The reamer is set up between centers, and the toolpost spindle has a 4" grinding wheel on an arbor.  There's a mist-coolant dispenser to keep everything cool and lubricated.  The center on the chuck-side was turned in place out of some steel scrap, to ensure its concentricity with the spindle.

a

All together it turned out pretty well.  I turned down the shank and ground it as well, so it will fit in the lathe's drill chuck.

I overshot my target 22 mm by 5 microns, but that's not too shabby, considering the ticks on the lathe's cross slide are 25.4 microns each.  It seems to cut a tiny bit oversized, so it works out in the end to give me a very tight slip fit onto a 20mm ground shaft.

This method leaves no relief behind the cutting edges, so as you might expect, they drag a little bit.  The surface finish inside the bore is okay, but definitely not as nice as I'm used to getting with reamers.  Over all, this was definitely way more time and effort than just boring the holes like I normally would, but it was a fun exercise, and good to get some experience using a toolpost grinder.

## May 30, 2017

### Vector Hysteresis FOC

Here's round 3 of wrapping up draft blog posts I've been sitting on for a while.

This came out of thinking about sliding mode control and direct torque control, thanks to the nonlinear controls class I took this past term.  I did a more formal writeup for my final paper for the class, in the (unlikely) case you find that a more readable format.
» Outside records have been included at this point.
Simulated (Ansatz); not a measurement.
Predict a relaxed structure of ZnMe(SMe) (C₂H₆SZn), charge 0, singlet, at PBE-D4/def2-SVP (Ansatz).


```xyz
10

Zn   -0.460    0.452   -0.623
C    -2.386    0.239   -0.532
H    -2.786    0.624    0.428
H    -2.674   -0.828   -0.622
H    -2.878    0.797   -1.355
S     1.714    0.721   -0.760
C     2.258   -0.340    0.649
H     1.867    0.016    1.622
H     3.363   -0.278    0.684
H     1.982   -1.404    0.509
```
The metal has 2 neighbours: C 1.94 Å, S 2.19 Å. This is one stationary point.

In a typical FOC implementation, phase currents are measured and transformed into the rotor frame to get d and q axis currents.  Then two PI loops are run to control the d and q currents, with some feed-forward deal with the coupling between the voltage equations.  The two PI controllers output d and q voltages, which are transformed back to the stator frame, and approximated with PWM.

This usually works great, but here's another controller I thought of which is (maybe) conceptually easier, and requires no controller design or gain calculating to work.  In fact, it doesn't even use any motor parameters.  And it doesn't even use PWM.  At every step, it just picks which switches to turn on and off.  Because of how it works, it's quite robust to changing parameters, like the motor's inductance changing when it saturates.  Also, it has as fast as possible response given the open-loop dynamics of the motor.

The basic idea is as follows:  Given the position of the rotor and errors in d and q currents, which switches should be turned on and off to make the error decrease as fast as possible?

Every loop cycle, the controller measures current, looks at the error and where the rotor is, and chooses the switch states that send the current error towards zero the fastest.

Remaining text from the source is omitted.